Q&A Adrian Gonzalez

Adrian Gonzalez is a student of hitting, which should come as no surprise given that he is one of the game’s premier sluggers. The left-handed-hitting first baseman has a career slash line of .288/.369/.510, and this season he’s been even better. In his first 50 games with the Red Sox, he’s hitting a superstar-caliber .337/.385/.553.


David Laurila: Is hitting simple or is it complicated?

Adrian Gonzalez: Hitting is simple. We make it complicated. We look into mechanics and a lot of different things that could be wrong, instead of simplifying everything by staying back and letting our hands go to the ball. In this profession, because of how good the pitchers are, it’s hard not to look at a lot of different things.

Getting hits is extremely hard. Swinging, just getting up there and hitting, and doing the right mechanics, that’s what I’m saying is simple. But when you put in all of the equations, like the pitcher on the mound and the defense that’s behind him, that’s what makes it complicated.

DL: What role do hitting coaches play for you?

AG: They’re there to make sure there aren’t inconsistencies. I think that the best hitting coaches are the ones that know when to say something. A lot of times an issue doesn’t have to be mechanical; it can be mental. I’m at a point where I don’t need much guidance from them. I just need them to make sure my mind is in the right place.

DL: Mark McGwire told me that it’s impossible to cover all 17 inches of the plate at the big-league level, that you have to focus on one side or the other. Do you agree?
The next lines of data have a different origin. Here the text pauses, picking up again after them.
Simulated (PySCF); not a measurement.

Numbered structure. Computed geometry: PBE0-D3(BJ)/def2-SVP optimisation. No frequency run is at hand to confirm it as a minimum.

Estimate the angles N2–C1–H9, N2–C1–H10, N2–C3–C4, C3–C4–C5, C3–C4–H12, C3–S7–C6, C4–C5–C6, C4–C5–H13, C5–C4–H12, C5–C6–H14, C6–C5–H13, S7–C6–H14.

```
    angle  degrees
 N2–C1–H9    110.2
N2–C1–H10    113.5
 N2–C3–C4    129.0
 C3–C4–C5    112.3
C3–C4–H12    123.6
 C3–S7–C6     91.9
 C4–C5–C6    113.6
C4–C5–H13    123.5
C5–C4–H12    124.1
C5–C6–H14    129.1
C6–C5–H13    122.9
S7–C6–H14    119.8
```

AG: Sure. If you focus on the whole plate, then you’re going to swing at everything and you’re not going to be able to get a good pitch to drive. And looking at one side isn’t guessing. It’s game planning.

DL: What goes into game planning?

AG: You have to make sure that… for me, I watch every pitcher. I write down what I think, what I’m going to look for, what my game plan will be, whether it’s going to be to look away, look in, look up, look down. From there, I go into the game knowing that I have a game plan I can go with. Win or lose, I’m going to be prepared.

DL: How much does an individual pitcher impact your approach?

AG: Every pitcher is different, so you can’t have one approach for every pitcher. You need to make an approach off of each individual guy.

DL: Does the ballpark impact your approach?

AG: No. You’re not hitting to a ballpark, you’re hitting against a pitcher. [In a smaller park] you just know that you can mis-hit a ball and it might be a home run. I have the same approach here that I did in San Diego.

DL: How have you evolved as a hitter over the course of your career?

AG: I’ve learned a lot when it comes to staying behind the ball, and staying on top, knowing that you can’t have success against every pitcher with the same approach. You have to have different approaches. You have to know what kind of pitcher they are; you have to know what they’re trying to do against you.

DL: What do you see when the ball comes out of the pitcher’s hand?

AG: I see rotation. I can pick up on what the pitch is as soon as the pitcher lets go of it. Most of what you see is innate. If you ask some of the great hitters, they won’t all say the same thing. Some just see balls. Some guys see speed out of the hand. I can’t recognize speed, but I can recognize rotation. Some guys can recognize speed but not rotation and some guys just see a ball and swing. They just let their abilities take over and that’s not something you can teach.

DL: Are pitch recognition and plate discipline the same thing?

AG: They’re different, because you can recognize a pitch and hit it even though it’s out of the strike zone. Plate discipline means that you’re not going to swing at balls. A guy who has really good pitch recognition can hit pitches out of the zone for singles, doubles and even home runs. Look at a guy like Vladimir Guerrero. He’s got pitch recognition, whereas a guy who walks a lot might have plate discipline, but not recognition.

DL: It has been said that all good hitters get jammed. What does that mean?

AG: You’ve got to let the ball travel. You have to let the ball get deep and not be afraid to break your bat. To square up a pitch on the inside, you have to get your hands inside the ball. You can’t hit around the baseball. You have to stay inside.

DL: What do a lot of fans not understand about hitting?

AG: That hitting has evolved. It’s not the same that it was 10-15 years ago. Back then it was “go get the ball, hit it out front,” and now it’s “let it get to you, stay behind the ball, and make sure that your weight stays back.”

Pitchers are throwing more pitches now, and they’re moving the ball more. You can’t go out there and expect the ball to be straight. Very rarely will a pitcher throw a ball straight. Ten, 15 years ago, not every pitcher had four or five pitches. Now they do and you have to keep that in mind. Pitchers throw two-seamers, four-seamers and cutters with their fastball, and they throw a slider and a change, or a curveball and a change. The ball is moving all over the place and if you just go after the ball you’re going to get jammed or hit it off the end of the bat. You have to let it get deep.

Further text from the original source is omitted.